Takeaways from Berea’s Water Conservation Decision

Owsley Fork Lake

On Tuesday, the Berea City Council adopted a resolution for water conservation and drought policies, taking a needed step to gain federal approval for the expansion of Owsley Fork Dam. Here’s a summary of facts presented by analysts from Belle Engineering:

• Berea has 800 million gallons of water in its four reservoirs, Owsley Fork, Kale Lake, B-Lake, and Cowbell Hollow.
• 3 million gallons of water per day is currently needed serve Berea Municipal Utilities customers in the region, including residential, commercial and industrial clients.
• With population growth, 5 million gallons of water per day will be needed by 2055.
• The adopted conservation plan aims to reduce water consumption by 1 million gallons per day.
• Conservation measures in the plan include public education, flattening of water rates to discourage excessive waste and revising city building codes to incentivize the installation of water saving devices in structures. Plans for modifying rates during periods of severe drought are also included, along with policies to monitor and repair water leaks in the distribution system.
• Meanwhile, the city hopes to expand Owsley Fork Dam 50 percent by raising the wall by six feet. The change would add 40 acres to the 150-acre surface area, allowing the reservoir to hold approximately one billion gallons of water.
• The expansion plan would provide 4 million gallons of water per day, meeting the city’s water needs for the next half century.
• Berea’s share of the $12 million dam expansion would be $3.7 million.
• Other options for getting more water include: Purchasing water from the City of Richmond, $19 million; Building a pipeline to pump water from the Kentucky River, $14 million; Reusing reclaimed water, $9 million.
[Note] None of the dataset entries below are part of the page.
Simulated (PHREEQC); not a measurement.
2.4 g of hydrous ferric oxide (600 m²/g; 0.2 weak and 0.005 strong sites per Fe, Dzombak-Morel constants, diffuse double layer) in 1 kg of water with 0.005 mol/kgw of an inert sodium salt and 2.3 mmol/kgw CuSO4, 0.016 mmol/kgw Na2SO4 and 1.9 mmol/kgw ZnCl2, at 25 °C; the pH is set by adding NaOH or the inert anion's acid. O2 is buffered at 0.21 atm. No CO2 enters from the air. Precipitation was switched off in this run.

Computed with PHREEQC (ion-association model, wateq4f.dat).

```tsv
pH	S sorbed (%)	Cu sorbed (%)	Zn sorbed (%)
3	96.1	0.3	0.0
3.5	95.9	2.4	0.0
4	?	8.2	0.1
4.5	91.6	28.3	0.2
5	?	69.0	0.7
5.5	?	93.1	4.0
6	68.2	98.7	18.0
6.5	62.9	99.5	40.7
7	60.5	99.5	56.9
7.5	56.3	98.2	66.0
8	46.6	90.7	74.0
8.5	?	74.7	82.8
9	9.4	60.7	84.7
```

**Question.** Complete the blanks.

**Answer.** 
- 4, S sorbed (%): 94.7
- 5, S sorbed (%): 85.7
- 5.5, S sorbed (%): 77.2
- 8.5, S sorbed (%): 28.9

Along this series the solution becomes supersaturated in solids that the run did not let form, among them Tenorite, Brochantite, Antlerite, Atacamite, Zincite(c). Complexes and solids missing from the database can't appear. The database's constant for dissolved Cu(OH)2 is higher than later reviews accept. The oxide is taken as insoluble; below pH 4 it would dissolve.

So far city officials have been encouraged by progress in the application process, however, the Owsley Fork Dam rehabilitation plan is subject to final approval by the Army Corps of Engineers.

One thought on “Takeaways from Berea’s Water Conservation Decision”

  1. During construction of new buildings on Berea’s campus, it was noted that water was leaking from the water lines adjacent to the project. It was estimated that the volume of water that could be seen was on the order of 12,000 gallons per day.
    What conservation efforts will the college put in place to detect and correct this loss of a valuable natural resource?